Amazon Polly is a service that turns text into lifelike speech, allowing you to create applications that talk, and build entirely new categories of speech-enabled products.
Polly’s Text-to-Speech (TTS) service uses advanced deep learning technologies to synthesize natural sounding human speech. With dozens of lifelike voices across a broad set of languages, you can build speech-enabled applications that work in many different countries.
This plugin provides AWS Polly - Text to Speech services in two request modes:
Synthesize Speech (Sync): Synchronous request mode, useful for small file and time-sensitive application.
Synthesize Speech Task (Async): Asynchronous request mode, useful for large file and time-insensitive application, requiring an AWS S3 Bucket.
In synchronous mode, the limit for input text or SSML is a maximum of 6000 characters total, of which no more than 3000 can be billed characters (e.g. excluding punctuation, spaces, SSML tags and such). The output audio stream (synthesis) is limited to 10 minutes. After this is reached, any remaining speech is cut off.
In asynchronous mode, the limit for the input text can be up to 100,000 billed characters (200,000 total characters). SSML tags are not counted as billed characters.
To interact with AWS S3, it is highly recommended to use this plugin in conjunction of our AWS S3 & SQS Utilities plugin to provide the Put, Get, and Delete a file from AWS S3.
The plugin returns a list of available voices, and the audio datastream in synchronous mode, and additionally AWS TaskId and Status in asynchronous mode.
I want to build an app capable of reading out loud entire books, while highlighting the sentence that is currently being read (just like in a karaoke). AWS Polly uses Speech Marks for this.
Does your plugin support speech marks api requests? If not, is there any other way to achieve what I want using your plugin or any other plugin that you know?

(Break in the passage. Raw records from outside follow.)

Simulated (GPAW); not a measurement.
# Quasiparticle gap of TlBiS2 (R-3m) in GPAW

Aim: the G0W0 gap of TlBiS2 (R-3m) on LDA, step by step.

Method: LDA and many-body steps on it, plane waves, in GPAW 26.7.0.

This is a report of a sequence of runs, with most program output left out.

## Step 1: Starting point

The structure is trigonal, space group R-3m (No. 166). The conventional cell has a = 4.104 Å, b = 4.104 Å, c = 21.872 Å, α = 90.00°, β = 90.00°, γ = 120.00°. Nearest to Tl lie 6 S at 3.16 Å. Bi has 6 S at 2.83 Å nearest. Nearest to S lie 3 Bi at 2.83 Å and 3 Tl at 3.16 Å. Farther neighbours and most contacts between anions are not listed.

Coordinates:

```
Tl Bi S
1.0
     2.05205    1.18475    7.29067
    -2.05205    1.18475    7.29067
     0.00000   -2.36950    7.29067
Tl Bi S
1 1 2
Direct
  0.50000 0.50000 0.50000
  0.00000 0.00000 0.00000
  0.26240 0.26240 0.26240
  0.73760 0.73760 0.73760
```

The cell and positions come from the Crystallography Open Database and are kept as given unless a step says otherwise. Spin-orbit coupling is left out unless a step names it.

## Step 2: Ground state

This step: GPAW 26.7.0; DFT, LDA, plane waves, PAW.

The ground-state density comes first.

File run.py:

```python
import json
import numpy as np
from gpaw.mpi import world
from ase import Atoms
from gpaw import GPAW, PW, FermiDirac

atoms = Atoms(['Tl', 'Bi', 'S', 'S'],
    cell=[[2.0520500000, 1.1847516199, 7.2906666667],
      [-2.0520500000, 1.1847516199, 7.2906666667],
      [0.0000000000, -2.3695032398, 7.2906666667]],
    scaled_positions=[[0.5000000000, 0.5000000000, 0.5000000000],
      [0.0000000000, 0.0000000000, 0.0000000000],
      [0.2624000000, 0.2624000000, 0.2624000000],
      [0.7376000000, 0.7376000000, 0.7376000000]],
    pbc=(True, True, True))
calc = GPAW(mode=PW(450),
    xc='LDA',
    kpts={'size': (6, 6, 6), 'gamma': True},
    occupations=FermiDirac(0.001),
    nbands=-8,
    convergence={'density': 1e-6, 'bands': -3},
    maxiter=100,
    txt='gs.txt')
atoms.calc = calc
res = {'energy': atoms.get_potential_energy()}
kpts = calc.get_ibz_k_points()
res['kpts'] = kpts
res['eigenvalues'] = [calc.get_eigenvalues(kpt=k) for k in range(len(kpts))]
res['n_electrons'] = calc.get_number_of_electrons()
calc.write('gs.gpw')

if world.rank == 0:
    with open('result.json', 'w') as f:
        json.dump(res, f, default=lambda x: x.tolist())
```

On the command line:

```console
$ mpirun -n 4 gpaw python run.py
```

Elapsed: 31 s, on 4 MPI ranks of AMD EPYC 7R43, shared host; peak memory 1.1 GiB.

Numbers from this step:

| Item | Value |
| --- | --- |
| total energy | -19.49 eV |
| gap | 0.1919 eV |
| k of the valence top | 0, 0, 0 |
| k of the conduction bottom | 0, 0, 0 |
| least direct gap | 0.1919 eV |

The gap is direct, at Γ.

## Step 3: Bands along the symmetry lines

Just to let you know that this plugin now supports speechmarks!
As Jeff would put himself
Speech marks are metadata that describe the speech that you synthesize, such as where a sentence or word starts and ends in the audio stream. When you request speech marks for your text, Amazon Polly returns this metadata instead of synthesized speech. By using speech marks in conjunction with the synthesized speech audio stream, you can provide your applications with an enhanced visual experience.
For example, combining the metadata with the audio stream from your text can enable you to synchronize speech with facial animation (lip-syncing) or to highlight written words as they’re spoken.
Perhaps @phrase9 will show a particular interest on this